How to Migrate a Project to Incremental
Beta
Step-by-step guide to migrate an entire Profiles project from non-incremental to incremental mode.
This tutorial walks you through migrating an entire Profiles project from non-incremental to incremental mode. It covers the systematic workflow: auditing your project, configuring inputs, converting features, eliminating input vars, and validating results.
For converting individual features, see How to Make Features Incremental.
Overview
An incremental Profiles project processes only new and changed data on each run, rather than reprocessing all historical data. This reduces compute costs, improves latency, and enables faster data freshness.

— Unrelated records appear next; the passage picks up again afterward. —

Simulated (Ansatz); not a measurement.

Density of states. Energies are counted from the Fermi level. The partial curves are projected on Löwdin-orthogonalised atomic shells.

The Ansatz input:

Migration follows a specific order of operations:
- Audit your project
- Verify and mark append-only inputs
- Handle ephemeral SQL models
- Convert entity vars (add
merge clauses) - Eliminate input vars
- Validate with
--rebase_incremental
Prerequisites
Before starting migration, make sure that:
1: Audit your project
Before making any changes, inventory your project to understand what needs to migrate.
Identify all components
Review your project files and list:
| Resource | File name | Description |
|---|
| Inputs | inputs.yaml | All input sources and their table types |
| SQL models | sql_models.yaml | All SQL template models, noting which are ephemeral |
| Entity vars | profiles.yaml | All entity vars, their aggregation functions, and from sources |
| Input vars | profiles.yaml | All input vars (must be eliminated or converted) |
For each input, determine whether it is append-only or mutable:
| Input type | Append-only | Examples |
|---|
| Event streams (facts) | Yes | Page views, purchases, clicks, logins |
| Slowly-changing dimensions | No | User profiles, account settings, subscription status |
| Snapshot tables | No | Daily balance snapshots, inventory levels |
Input vars scan all input data on every run and cannot be made incremental. If your project has input vars, you must convert them (see Step 5).
For a model to participate in incremental processing, its upstream inputs must be append-only. This step ensures you correctly identify and mark them.
Verify append-only behavior
Use these three checks to verify an input is truly append-only:
1. Business semantics check
Ask: Is the underlying source a fact table (events) or a slowly-changing dimension?
- Fact tables (events, transactions, clicks) are typically append-only — rows represent immutable events
- Dimension tables (user profiles, account settings) are not append-only — rows are updated in place
2. Warehouse verification query
Run this query against your warehouse to check for duplicate or updated rows:
SELECT entity_id_column, COUNT(*)
FROM your_input_table
GROUP BY entity_id_column
HAVING COUNT(*) > 1;
If this returns rows, inspect whether duplicates represent distinct events (append-only) or updates to the same record (not append-only).
3. Downstream usage inspection
Check how the input is used in SQL models and entity vars. If a model selects the “latest” attribute value (such as current subscription status or country), that suggests the input receives updates and is NOT append-only.

When in doubt about whether an input is append-only, treat it as not append-only.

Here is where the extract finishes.